The Tipping Point: 10 Quotes by Malcolm Gladwell

10 Quotes by Malcom Gladwell Intelligenthq

Malcolm Gladwell, considered to be by the Time Magazine one of the 100 most influential people, is a Canadian journalist based in New York, that is  famously know for his highly creative books. His writing lead New York Times to call him the “Dale Carnegie … of the iPod generation”. Malcolm is one of the most fascinating nonfiction writers of our time, a master of storytelling that skillfully uses suspence and mistery, to produce insightful analysis of our world by linking together all kinds of original ideas.

In addition to being a bestselling author, Gladwell is also a speaker and has been on job as a staff writer for The New Yorker since 1996. His books, The Tipping Point: How Little Things Make a Big Difference (2000), Blink: The Power of Thinking Without Thinking (2005), Outliers: The Story of Success (2008), and What the Dog Saw: And Other Adventures (2009) have all appeared on The New York Times bestsellers list. What inspired him to write his first book, The Tipping Point, which was published in 2000, was the sudden drop of crime in New York. The subsequent books were all the result of research in the areas of psychology, social psychology and sociology.  When asked for the process behind his writing, he said: “I have two parallel things I’m interested in. One is, I’m interested in collecting interesting stories, and the other is I’m interested in collecting interesting research. What I’m looking for is cases where they overlap”.

Malcolm was born in England, to Graham Gladwell, a British mathematics professor and Joyce, a Jamaican psychotherapist. He grew up in rural Ontario, and now lives in New York City.

Here are 10 of my favorite quotes by Malcolm Gladwell:

1.“…If you work hard enough and assert yourself, and use your mind and imagination, you can shape the world to your desires. ”

2. “To build a better world we need to replace the patchwork of lucky breaks and arbitrary advantages today that determine success–the fortunate birth dates and the happy accidents of history–with a society that provides opportunities for all.”

3. “The key to good decision making is not knowledge. It is understanding. We are swimming in the former. We are desperately lacking in the latter.”

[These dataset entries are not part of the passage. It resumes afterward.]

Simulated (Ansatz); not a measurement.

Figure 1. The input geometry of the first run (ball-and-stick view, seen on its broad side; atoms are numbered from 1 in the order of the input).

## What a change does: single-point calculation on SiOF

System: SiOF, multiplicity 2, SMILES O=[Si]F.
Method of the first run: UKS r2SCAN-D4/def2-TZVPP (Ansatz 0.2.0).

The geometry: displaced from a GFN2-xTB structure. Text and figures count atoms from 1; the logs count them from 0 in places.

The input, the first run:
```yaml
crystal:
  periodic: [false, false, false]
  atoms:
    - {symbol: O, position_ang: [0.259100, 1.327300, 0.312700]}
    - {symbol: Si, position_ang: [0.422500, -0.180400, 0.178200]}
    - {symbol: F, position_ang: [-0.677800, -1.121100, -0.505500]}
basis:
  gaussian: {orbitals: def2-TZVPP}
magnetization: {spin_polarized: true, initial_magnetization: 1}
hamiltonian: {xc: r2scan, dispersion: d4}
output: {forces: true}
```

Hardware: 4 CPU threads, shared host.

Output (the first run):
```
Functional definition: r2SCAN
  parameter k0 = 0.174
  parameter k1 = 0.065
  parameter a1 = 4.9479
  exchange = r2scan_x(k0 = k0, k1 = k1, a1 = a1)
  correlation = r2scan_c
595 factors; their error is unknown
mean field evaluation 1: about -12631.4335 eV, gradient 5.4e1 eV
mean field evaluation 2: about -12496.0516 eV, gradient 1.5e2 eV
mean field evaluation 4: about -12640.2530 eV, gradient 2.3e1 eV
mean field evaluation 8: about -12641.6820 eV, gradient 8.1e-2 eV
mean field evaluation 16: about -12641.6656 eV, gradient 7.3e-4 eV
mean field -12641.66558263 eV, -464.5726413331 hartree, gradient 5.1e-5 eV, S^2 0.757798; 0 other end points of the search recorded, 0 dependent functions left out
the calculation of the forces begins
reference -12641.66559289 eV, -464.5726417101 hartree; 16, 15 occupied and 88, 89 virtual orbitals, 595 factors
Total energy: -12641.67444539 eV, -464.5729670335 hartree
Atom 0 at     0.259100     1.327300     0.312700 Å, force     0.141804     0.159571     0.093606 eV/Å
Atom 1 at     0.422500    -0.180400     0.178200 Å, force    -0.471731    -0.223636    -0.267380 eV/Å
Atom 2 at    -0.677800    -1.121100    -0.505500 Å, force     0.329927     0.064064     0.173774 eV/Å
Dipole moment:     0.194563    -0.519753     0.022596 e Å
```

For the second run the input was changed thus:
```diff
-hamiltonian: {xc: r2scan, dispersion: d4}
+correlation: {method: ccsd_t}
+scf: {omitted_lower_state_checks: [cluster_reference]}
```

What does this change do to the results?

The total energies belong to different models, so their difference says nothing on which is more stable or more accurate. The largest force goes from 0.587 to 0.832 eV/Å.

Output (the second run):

4. “We have, as human beings, a storytelling problem. We’re a bit too quick to come up with explanations for things we don’t really have an explanation for.”

5. “I am explicitly turning my back on, I think, these kind of empty models that say, you know, you can be whatever you want to be. Well, actually, you can’t be whatever you want to be. The world decides what you can and can’t be. And the appropriate place to provide opportunities is at the world level, not the individual level.”

6.  “Do you see the consequences of the way we have chosen to think about success? Because we so profoundly personalize success, we miss opportunities to lift others onto the top rung…We are too much in awe of those who succeed and far too dismissive of those who fail. And most of all, we become much too passive. We overlook just how large a role we all play—and by “we” I mean society—in determining who makes it and who doesn’t.”

7.  “Insight is not a lightbulb that goes off inside our heads. It is a flickering candle that can easily be snuffed out.”

8. “My earliest memories of my father are of seeing him work at his desk and realizing that he was happy. I did not know it then, but that was one of the most precious gifts a father can give his child.”

9. “In fact, researchers have settled on what they believe is the magic number for true expertise: ten thousand hours.”

10.  “It is those who are successful, in other words, who are most likely to be given the kinds of special opportunities that lead to further success. It’s the rich who get the biggest tax breaks. It’s the best students who get the best teaching and most attention. And it’s the biggest nine- and ten-year-olds who get the most coaching and practice. Success is the result of what sociologists like to call “accumulative advantage.”